With respect to the various shunting methods considered (flat switching and push shunting), CN maintains that the complainant would suffer more inconvenience if locomotives had to be used to bring each car to the cars to which they were to be connected, because of the time required to do so.
CN also agreed to issue a bulletin during the course of the following summer reminding employees that they were to shut off the engines of locomotives while not in use whenever possible without adversely affecting railway operations and reiterating its instructions to employees that the storage track was to be used to park locomotives not in use.
Some eleven months later, as the parties had been unable to reach agreement, the complainant requested that the Agency render its decision on his complaint of October 28, 1998. He asserts that the storage track is used to repair car wheels, not to park locomotives. The complainant further points out that he still suffers inconvenience from the noise of the shunting operations performed at night.

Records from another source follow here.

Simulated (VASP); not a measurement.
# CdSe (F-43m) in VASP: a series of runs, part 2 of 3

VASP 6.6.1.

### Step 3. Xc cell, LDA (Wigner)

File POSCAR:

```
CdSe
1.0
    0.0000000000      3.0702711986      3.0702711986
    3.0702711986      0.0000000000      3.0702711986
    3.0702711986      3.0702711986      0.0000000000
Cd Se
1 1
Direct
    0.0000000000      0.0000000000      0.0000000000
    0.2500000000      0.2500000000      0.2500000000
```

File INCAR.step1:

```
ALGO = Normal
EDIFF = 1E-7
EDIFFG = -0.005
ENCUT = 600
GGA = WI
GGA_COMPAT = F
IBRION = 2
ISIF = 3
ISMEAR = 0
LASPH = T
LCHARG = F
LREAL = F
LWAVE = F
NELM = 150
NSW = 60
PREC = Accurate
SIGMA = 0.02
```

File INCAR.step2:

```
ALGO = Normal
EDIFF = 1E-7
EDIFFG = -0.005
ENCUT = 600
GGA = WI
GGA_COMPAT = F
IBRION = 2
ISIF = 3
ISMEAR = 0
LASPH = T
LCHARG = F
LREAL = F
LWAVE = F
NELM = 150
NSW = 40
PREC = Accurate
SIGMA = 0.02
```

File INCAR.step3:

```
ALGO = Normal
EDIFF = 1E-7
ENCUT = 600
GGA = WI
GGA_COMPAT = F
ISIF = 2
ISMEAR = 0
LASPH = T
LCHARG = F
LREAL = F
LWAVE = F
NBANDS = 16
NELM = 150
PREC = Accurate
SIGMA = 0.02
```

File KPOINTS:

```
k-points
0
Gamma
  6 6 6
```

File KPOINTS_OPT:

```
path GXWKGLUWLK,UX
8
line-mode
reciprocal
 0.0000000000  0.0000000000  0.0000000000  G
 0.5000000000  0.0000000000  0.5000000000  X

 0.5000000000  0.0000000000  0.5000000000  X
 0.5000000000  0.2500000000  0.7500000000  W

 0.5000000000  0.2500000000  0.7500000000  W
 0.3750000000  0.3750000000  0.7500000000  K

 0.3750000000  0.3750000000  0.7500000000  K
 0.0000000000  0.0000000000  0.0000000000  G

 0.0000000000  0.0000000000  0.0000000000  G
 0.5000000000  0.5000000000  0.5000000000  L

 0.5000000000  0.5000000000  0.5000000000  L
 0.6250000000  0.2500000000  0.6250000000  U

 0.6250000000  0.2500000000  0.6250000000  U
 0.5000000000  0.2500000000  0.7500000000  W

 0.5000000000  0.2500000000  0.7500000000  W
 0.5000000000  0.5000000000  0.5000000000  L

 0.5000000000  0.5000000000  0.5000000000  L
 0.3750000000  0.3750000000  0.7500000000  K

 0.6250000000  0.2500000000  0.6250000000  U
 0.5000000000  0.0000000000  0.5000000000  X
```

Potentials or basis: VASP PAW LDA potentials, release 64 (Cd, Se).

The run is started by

A few weeks later, the complainant advised the Agency that he sold his property and would leave the premises on June 26, 2000.
Pursuant to section 19 of the National Transportation Agency General Rules, SOR/88-23, CN sent the complainant interrogatories dealing in particular with why the complainant bought a property within the limits of a rail yard, the price paid, the importance attached to the presence of the railway tracks in the acquisition of the property, and steps taken, if any, to sell it.
In its final response, CN submits that the Agency cannot rule on the complaint for lack of jurisdiction. In CN's opinion, the complaint falls with the purview of the Railway Safety Act, R.S.C., 1985, c. 32 (4th Supp.). CN argues that, for the Agency to be able to exercise jurisdiction pursuant to subsection 95(2) of the CTA, CN must exercise one of the powers enumerated in paragraph 95(1)a) et al. of the CTA. CN maintains that it is not exercising any of the powers enumerated in the relevant paragraphs. CN adds that the activities specified in paragraph 95(1)(e) of the CTA can only refer to the activities specified in the preceding paragraphs according to the ejusdem generis rule. As a result, it is CN's view that the Agency would not have jurisdiction in operational matters.
Subsidiarily, CN asserts that it operates its undertaking in an acceptable manner consistent with recognized railway practices. The railway operations are susceptible to fluctuations over time, and the complainant cannot claim a vested right to the scale of CN's railway operations at the time of purchase of his property in 1987. As the complainant chose to buy a property within a rail yard because of the relatively low price of that property, he cannot subsequently complain about the expansion of the railway operations. CN submits that it has demonstrated that it cannot alter its operating methods, although it has at times been able to reduce the impact of its operations on the complainant.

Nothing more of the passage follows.